The operating envelope of an insertable PC pump is dependent upon pump length, pump outside diameter and the rotational operating speed. In the prior art system, the pump length is essentially fixed by the distance between the seating nipple and the no turn pin in the special joint of tubing. Pump diameter is essentially fixed by the seating nipple size. Stated another way, these factors define the operating envelope of the pump. For a given operating speed, production volume can be gained by lengthening stator pitch and decreasing the total number of pitches inside the fixed operating envelope. Volume is gained at the expense of decreasing lift capacity. On the other hand, lift capacity can be gained within the fixed operating envelope by shortening stator pitch and increasing the total number of pitches. Production volume can only be gained, at a given lift capacity, by increasing operating speed. This, in turn, increase pump wear and decreases pump life. For a given operating speed and a given seating nipple sizes, the operating envelope of the prior art system can only be changed by pulling the entire tubing string and adjusting the operating envelope by changing the distance between the seating nipple and the special joint of tubing containing the locking pin. Alternately, the tubing can be pulled and the seating nipple can be changed thereby allowing the operating envelope to be changed by varying pump diameter. Either approach requires that the production tubing string be pulled at significant monetary and operating expense.

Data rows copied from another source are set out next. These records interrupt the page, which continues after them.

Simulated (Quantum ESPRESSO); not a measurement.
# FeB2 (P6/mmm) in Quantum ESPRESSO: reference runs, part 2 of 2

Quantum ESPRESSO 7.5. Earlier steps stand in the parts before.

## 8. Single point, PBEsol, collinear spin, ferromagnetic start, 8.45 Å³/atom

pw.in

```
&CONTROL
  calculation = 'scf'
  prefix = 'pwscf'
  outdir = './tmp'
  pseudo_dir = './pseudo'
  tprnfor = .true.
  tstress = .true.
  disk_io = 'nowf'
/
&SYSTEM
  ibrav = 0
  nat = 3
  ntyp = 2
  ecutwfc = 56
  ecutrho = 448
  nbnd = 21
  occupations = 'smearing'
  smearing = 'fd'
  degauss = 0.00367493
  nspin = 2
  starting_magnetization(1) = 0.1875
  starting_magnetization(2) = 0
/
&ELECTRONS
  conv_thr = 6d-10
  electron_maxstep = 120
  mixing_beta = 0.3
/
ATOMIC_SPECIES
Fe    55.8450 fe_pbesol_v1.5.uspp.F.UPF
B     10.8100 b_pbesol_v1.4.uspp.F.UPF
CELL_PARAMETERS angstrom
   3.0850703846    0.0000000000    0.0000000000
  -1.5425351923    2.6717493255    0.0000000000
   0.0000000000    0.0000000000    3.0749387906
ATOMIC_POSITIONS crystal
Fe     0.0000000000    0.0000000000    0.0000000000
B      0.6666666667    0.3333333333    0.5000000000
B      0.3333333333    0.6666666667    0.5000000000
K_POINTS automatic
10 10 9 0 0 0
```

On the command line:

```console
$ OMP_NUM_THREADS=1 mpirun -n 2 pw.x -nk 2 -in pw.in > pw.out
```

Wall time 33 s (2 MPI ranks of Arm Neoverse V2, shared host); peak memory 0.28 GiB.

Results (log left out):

During operation, it is possible that the insertable PC pump assembly may need to be flushed to remove sand and other debris from the stator/rotor subsection. To perform this flushing operation, the rotor component is pulled upward from the stator by means of the sucker rod string. In order to avoid disengaging the entire pump assembly from the seating nipple, the rotor is moved upward only until it is located in the flush tube between the seating/no-go assembly and the stator/rotor subassembly. The pump may now be flushed, and then the rotor reinstalled without completely reseating the entire pump assembly. Since the prior art insertable PC pump assembly is picked up from the top of the rotor, the flush tube extension assembly is required. Furthermore, the length of the flush tube extension must be at least as long as the rotor, for reasons that will become apparent in a subsequent section of this disclosure. The entire assembly will then be at least twice as long as the stator. This presents a problem in optimizing stator length within the operation, and clearly illustrates a major deficiency in prior art insertable PC pump systems.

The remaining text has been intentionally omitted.